JuliaLang / julia

The Julia Programming Language
https://julialang.org/
MIT License
45.73k stars 5.48k forks source link

`readbytes!` method for element types other than UInt8 #47413

Open apaz-cli opened 2 years ago

apaz-cli commented 2 years ago

In trying to fix #47404, we noticed that it's really hard to read UTF16 data from files. Long ago there used to be utf16() and utf32() functions to do the conversion, but they were deprecated and removed.

The prevailing narrative is "UTF8 everywhere," and I agree wholeheartedly. But, reading UTF16 and UTF32 data, especially from a file, and converting to UTF8 ought to be easier.

vtjnash commented 2 years ago

For minor clarification, the conversions are still easy (just transcode), but we do not appear to have an equivalent of readbytes! for anything except UInt8, which means even other primitive bits type (Int8, UInt16, etc.) have no simple way to slurp in from a file until EOF. And if we do read it in as bytes, it is quite awkward (as well as feeling unnecessary) to copy it over into a UInt16 buffer in preparation for calling transcode.

PallHaraldsson commented 2 years ago

Where/what do you need to read in UTF-16 for Julia itself (or UTF-32?!)? Note there are also packages for those, if for outside of Julia.

gbaraldi commented 2 years ago

There is an operating system called Windows unfortunately :)

PallHaraldsson commented 2 years ago

Yes, I mean where exactly in Julia itself (which file) you need to read such an UTF-16 file. :) I mean its contents (file names are always UTF-16 in the file-system, contents need not be).
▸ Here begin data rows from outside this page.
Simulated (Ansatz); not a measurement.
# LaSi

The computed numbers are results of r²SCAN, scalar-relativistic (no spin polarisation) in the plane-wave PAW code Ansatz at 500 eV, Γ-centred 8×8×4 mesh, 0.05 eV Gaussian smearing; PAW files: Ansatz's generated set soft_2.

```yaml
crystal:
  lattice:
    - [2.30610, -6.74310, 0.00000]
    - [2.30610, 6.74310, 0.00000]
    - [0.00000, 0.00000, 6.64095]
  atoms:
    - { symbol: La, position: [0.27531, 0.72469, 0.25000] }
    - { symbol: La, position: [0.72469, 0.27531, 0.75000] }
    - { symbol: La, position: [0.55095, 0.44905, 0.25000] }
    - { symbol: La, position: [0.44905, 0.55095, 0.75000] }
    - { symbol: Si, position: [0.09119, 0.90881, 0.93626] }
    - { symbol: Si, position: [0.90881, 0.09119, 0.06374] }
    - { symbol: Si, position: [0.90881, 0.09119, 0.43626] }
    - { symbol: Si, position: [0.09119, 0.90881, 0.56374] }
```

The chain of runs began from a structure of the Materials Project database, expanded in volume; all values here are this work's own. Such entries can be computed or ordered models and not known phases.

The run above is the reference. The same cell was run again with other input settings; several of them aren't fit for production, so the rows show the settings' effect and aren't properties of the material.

PallHaraldsson commented 2 years ago

Julia opens file with (on Windows): https://github.com/JuliaLang/julia/blob/8a9589d5a5d9f6bbc3dd8cbcdfb93fa03527c796/src/support/ios.c#L950

deprecated because more-secure versions are available; see _sopen_s, _wsopen_s

It (and the replacement functions) have options, not used:

_O_U16TEXT | Opens a file in Unicode UTF-16 mode. _O_U8TEXT | Opens a file in Unicode UTF-8 mode. _O_WTEXT | Opens a file in Unicode mode.

I'm not sure if that applies or: https://learn.microsoft.com/en-us/cpp/c-runtime-library/reference/fopen-wfopen?view=msvc-170

ccs=encoding | Specifies the encoded character set to use (one of UTF-8, UTF-16LE, or UNICODE) for this file.

I'm not sure, but some of these options may only be available on recent (i.e. Windows 10+) versions.

apaz-cli commented 2 years ago

Do all non-windows platforms that we support have iconv()? It was standardized in POSIX 2001. If yes it should be relatively simple to implement, depending on what the API should be. But grepping through the repo, I see that there's a libiconv jll, and libcurl doesn't assume its presence either.

StefanKarpinski commented 2 years ago

Based on @vtjnash's comment, maybe the simplest solution is to support reading data in as Vector{UInt16} and Vector{UInt32} until EOF? Of course then there's the question of what to do if there are dangling bytes.

vtjnash commented 2 years ago

yeah, it is unclear if we should error or drop them, but either would probably be okay

giordano commented 2 years ago

Error may be the safest option as the error can be later made something else if a more sensible alternative emerges?

JeffBezanson commented 2 years ago

We could add a method to readbytes! --- the name doesn't seem ideal but it is still reading bytes from the file...

vtjnash commented 2 years ago

On slack (#triage) there was some agreement that transcode(String, reinterpret(UInt16, read(io))) may be the current best strategy for reading a UTF-16 file into a String, though it currently lacks a measure of discoverability (e.g. it seems to not be an obvious way to get this data from the file).

And just a secondary note also that write does not share this problem, since the ambiguous operation does not occur of "write as much of this array as possible". Thus write(io, rand(UInt16, 4)) is already the complement of both read!(stdin, zeros(UInt16, 4)) and readbytes!